Interest rates are going up again. So what does that mean for you?


SAN ANTONIO – For the third time this year, the Federal Reserve has raised interest rates.

Fed policymakers raised the federal funds rate a quarter percentage point from 2 percent to 2.25 percent. The rate helps determine rates for mortgages, credit cards and other consumer borrowing.

Looking ahead to 2019, Fed officials expect at least three rate hikes will be necessary, and one more in 2020.

RELATED: Federal Reserve hikes rates for third time this year

But USAA Advice Director Matthew Angel said that when looking at major financial decisions, don’t let changing rates be the primary factor that drive you to a decision you may regret later.

"You want to make sure you have a solid emergency cushion of savings and take into account how stable your financial situation is before making any major purchases," he said.

So how could these ongoing rate hikes affect you?

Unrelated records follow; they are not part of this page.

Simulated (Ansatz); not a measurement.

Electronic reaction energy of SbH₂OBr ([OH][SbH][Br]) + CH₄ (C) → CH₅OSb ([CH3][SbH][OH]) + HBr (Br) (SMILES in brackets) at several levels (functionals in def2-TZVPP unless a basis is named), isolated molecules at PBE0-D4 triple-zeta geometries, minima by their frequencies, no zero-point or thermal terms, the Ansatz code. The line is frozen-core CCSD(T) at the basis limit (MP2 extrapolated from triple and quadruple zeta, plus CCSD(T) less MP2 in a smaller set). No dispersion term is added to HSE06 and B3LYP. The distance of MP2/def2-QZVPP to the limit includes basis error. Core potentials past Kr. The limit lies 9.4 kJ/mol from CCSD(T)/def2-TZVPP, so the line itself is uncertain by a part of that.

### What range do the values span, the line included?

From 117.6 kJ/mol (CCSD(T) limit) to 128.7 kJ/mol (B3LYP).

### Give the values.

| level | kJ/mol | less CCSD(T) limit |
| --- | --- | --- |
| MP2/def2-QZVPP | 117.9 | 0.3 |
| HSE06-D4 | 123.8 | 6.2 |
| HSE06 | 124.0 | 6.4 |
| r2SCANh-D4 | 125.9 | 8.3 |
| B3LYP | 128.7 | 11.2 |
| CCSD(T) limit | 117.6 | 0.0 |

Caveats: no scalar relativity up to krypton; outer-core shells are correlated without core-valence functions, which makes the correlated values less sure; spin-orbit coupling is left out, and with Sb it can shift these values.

A bump in the Fed interest rate shouldn't change the rate on your existing fixed interest car loan, Angel said. For new loans, rates may start to trend up over time. While everyone wants to get a low rate on the car loan, focus on the overall affordability of the car based on your budget. Zero percent or other low rates can be dazzling, but car prices vary dramatically and can significantly impact your bottom line. Everyone’s situation is different, but shoot for 15 percent or less of your take-home pay as a good starting point for car expenses, including payment, insurance, and maintenance costs.


Consider it may be time to make a long-term borrowing decision, like buying a home, Angel said. Today’s affordable home can change tomorrow, and even small increases in interest rates can really impact the monthly payment for a home. Consider if you bought a $200,000 home, putting 20 percent down payment on a 30-year mortgage. Going from a 4 percent rate to 5 percent rate on the mortgage could increase your monthly principal and interest a little under $100 monthly. That can add up to a very large sum over the life of the loan.


Consider reducing debts now, Angel said. Variable interest rates on credit cards or other types of consumer loans may not go up overnight, but will tend to trend upwards over time. Paying them down now can save you from future pain later on. Fixed rates on most existing student loans typically won’t change with Fed interest changes, although some student debt rates can and do change over time.


Rates that you earn on your personal savings account will likely not go up right away, and may take some time for you to see increased earnings, Angel said.

Finally, Angel recommends getting a financial checkup, having a financial plan and reviewing it annually with a qualified professional.

"With changing interest rates there may be other things you can do to impact your long term plan, and if it’s been a while since you had a checkup, let this be a good motivator to give your plan a review," he said.